Busting the filbuster
Save the Senate rules for legislation, not confirmations
On Friday the Senate Republicans confirmed Judge Neil Gorsuch to the Supreme Court. In so doing, Majority Leader Mitch McConnell changed the rules of the institution to prohibit a Democratic filibuster.
What to make of this development?
The filibuster, long a part of Senate tradition, has become increasingly important in the past 30 years. While it only takes a simple majority of 51 senators to pass a bill through the chamber, a supermajority of 60 senators is required to end debate before an up-or-down vote occurs. In the real world, this is a distinction without a difference, but it is a big deal in the U.S. Senate. It means that a minority of just 41 senators can effectively kill a piece of legislation by talking it to death.
At first blush, this may seem unfair. After all, this is the United States of America, where the majority is supposed to rule. It is flat wrong for a minority to halt the legislative process in this way.
To the contrary, one of the original purposes of the Senate was to thwart popular majorities. At the Constitutional Convention in 1787, delegates from large states like Pennsylvania and Virginia wanted both chambers of Congress to be apportioned by population. But the small states objected, arguing that this would effectively shut out states like Delaware and New Hampshire.
Thus, the “Great Compromise” was hammered out: The House would be apportioned by population, while each state would get two seats in the Senate, regardless of the state’s population.

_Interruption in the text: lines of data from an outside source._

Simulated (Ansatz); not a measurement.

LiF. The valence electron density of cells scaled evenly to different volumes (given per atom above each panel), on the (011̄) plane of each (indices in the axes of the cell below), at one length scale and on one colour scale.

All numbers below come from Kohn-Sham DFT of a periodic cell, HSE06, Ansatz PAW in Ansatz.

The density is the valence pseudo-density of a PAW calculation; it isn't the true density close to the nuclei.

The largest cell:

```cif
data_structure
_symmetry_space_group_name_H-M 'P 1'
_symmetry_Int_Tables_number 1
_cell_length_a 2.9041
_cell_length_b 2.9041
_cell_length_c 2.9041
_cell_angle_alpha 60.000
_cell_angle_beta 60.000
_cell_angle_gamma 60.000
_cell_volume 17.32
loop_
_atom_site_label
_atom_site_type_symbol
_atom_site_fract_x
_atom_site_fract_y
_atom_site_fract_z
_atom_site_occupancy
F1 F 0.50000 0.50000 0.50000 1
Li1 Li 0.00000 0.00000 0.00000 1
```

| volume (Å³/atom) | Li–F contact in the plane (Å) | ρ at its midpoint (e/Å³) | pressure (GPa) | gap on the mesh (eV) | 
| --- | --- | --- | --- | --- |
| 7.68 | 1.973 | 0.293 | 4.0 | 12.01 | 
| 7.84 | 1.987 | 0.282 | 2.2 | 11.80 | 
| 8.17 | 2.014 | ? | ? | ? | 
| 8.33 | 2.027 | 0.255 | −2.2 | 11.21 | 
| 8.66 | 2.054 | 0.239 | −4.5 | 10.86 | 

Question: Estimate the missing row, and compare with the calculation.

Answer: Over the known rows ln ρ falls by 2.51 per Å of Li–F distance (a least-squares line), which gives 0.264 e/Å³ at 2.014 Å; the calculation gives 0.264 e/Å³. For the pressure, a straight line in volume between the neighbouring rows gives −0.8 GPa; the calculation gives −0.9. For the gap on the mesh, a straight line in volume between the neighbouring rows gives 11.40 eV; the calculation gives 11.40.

Our system of government, therefore, has never been democratic — at least not strictly speaking. The very design of the Senate has always given popular minorities an opportunity to participate in the legislative process.
The filibuster is of a piece with the design of the Senate. The Framers of the Constitution did not fuss over the details of legislative procedure, and instead gave each chamber of Congress supreme authority over its own rules. The filibuster was first employed about 20 years after the Constitution was ratified. The rule has hung around, in one manner or other, ever since. And for good reason. After all, the idea that a minority of 41 senators can stop legislation reinforces the function the Senate serves in our constitutional schema: To become law, a proposed piece of legislation must have broad and durable support.
No doubt, the filibuster makes it harder to govern the country when the people are evenly divided, as we are these days. But is that really such a bad thing? Contrast the persistent gridlock in the United States to the referendum in Britain to leave the European Union. That far-reaching, profound decision was made by the slightest of majorities — just 51.9 percent support to 48.1 percent opposition.
In our system of government, it is virtually impossible for 51.9 percent of Americans to dictate much of anything to 48.1 percent of Americans. In my opinion, this is one of our country’s greatest assets, not a liability. It is unwise to pass sweeping legislation with narrow, fleeting majorities. The design of the Senate makes that less likely to happen, and so also does the filibuster.
Still, there are certain tasks the Senate is obliged to carry out, regardless of how polarized the country may be. It must, for instance, confirm members of the executive and judicial branches. It must also work in conjunction with the House to raise revenue and appropriate money. These tasks are necessary for the day-to-day functioning of the government. Senate minorities should not be allow to gum up the works on these sorts of essential matters.
So, eliminating the judicial filibuster is probably a good thing. Senators may also consider eliminating it from appropriations bills. That way, a minority of senators could continue to halt changes they judge to be bad for the country, without interrupting the government’s essential business.